NANO 600 – tool solutions

A special category of vacuum heat treatment is high-speed steels, whether conventionally produced or from powder metallurgy (PM). Although these processes are seemingly simple, their complexity lies in the fact that we try to do them in classic vacuum furnaces, i.e. furnaces with a minimum size of 600×900 mm, 800 kg charge. This is not a good way. Since these steels cannot be optimally combined in one charge, mainly due to the mismatch in austenitization temperature, the charges are usually small and uneconomical. To tell the truth, at Bodycote we have essentially given up this business, and if possible, we have had it hardened by high-speed steel specialists.

Another finding was that if the quenching plant does not pay attention to this problem in detail, the quenching and tempering curves from the steel suppliers do not work as they expect, and usually the problem arises that the required hardness or toughness is not achieved. See, for example, the publication of Klára Tesárková [1].

The table below shows the heat treatment prescription for powder steel CPM® REX 121. To achieve the required hardness, a combination of quenching temperature and tempering temperature is necessary. This is quite a serious problem when the third parameter affecting the result is time. Almost insoluble in the conditions of a commercial vacuum quenching plant and combined charges.

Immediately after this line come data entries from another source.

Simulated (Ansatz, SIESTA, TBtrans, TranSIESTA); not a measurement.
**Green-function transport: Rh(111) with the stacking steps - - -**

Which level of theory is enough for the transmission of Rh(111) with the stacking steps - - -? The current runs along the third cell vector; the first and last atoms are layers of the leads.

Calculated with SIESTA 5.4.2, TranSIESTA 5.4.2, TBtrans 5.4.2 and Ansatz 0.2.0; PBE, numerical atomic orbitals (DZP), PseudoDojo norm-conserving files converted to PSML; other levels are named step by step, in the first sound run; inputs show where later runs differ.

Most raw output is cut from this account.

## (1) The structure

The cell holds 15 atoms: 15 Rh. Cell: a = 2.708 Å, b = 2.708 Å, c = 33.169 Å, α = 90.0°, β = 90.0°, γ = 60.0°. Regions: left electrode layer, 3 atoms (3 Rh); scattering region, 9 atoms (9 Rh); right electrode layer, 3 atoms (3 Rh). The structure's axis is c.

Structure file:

That is why salt baths are still considered the ideal solution for HSS. Short heating times, perfect homogeneity of the salt bath, the possibility of stepwise heating, isothermal or bainitic hardening, high cooling rate with the exclusion of the eutectic carbide precipitation area, minimal change in austenitic grain, etc.

Fig. 1 – Specification for  PM CPM® REX 121

Typical representatives of the HSS steel series are [2]:

• M2: Tough, good wear resistance, and good red hardness. Other names are: HS 6-5-2, 1.3343, S600 Steel, E M2, REX M2®, SKH 51, P6M5, and 6-6.
• M3:Good wear resistance and commonly used in form tools. Also known as: REX M3-1®, PM M3, and Corsair.
• M4: Excellent abrasion resistance. Other names are: HS 6-5-4, E M4, SKH 54, and Stark.
• M7: Widely used for drills. Known as 1.3348, HS 2-9-2, E M7, REX M7®, SKH 57, and Tatmo-VN.
• M42: Allows higher cutting speeds. Also known as: 1.3247, HS 2-10-1-8, S500, E M42, REX M42®, and Dynamax.
• PM M4: Excellent impact toughness and bend strength. Other names are: CPM REX M4 steel®, ASP 2004, and S690.
• PM T15: Provides long life. Known as: 1.3202, ASP 2015, CPM T15®, SKH 10, HS 12-0-5-5, and S399.
• PM A11: Good wear resistance: Other names are: CPM® 10V® and AISI A11.
• PM M48:Offers higher cutting speeds. Known as: 1.3207, CPM REX 76®, ASP 2048, HS 10-5-3-9, and SKH 57

Some of them require precise control of temperatures and times to achieve the desired results. In particular, M42 (1.3247, HS 2-10-1-8, S500, E M42, REX M42®) and T15 (1.3202, ASP 2015, CPM T15®, SKH 10, HS 12-0-5-5, and S399) have very narrow heat treatment windows due to the higher cobalt content.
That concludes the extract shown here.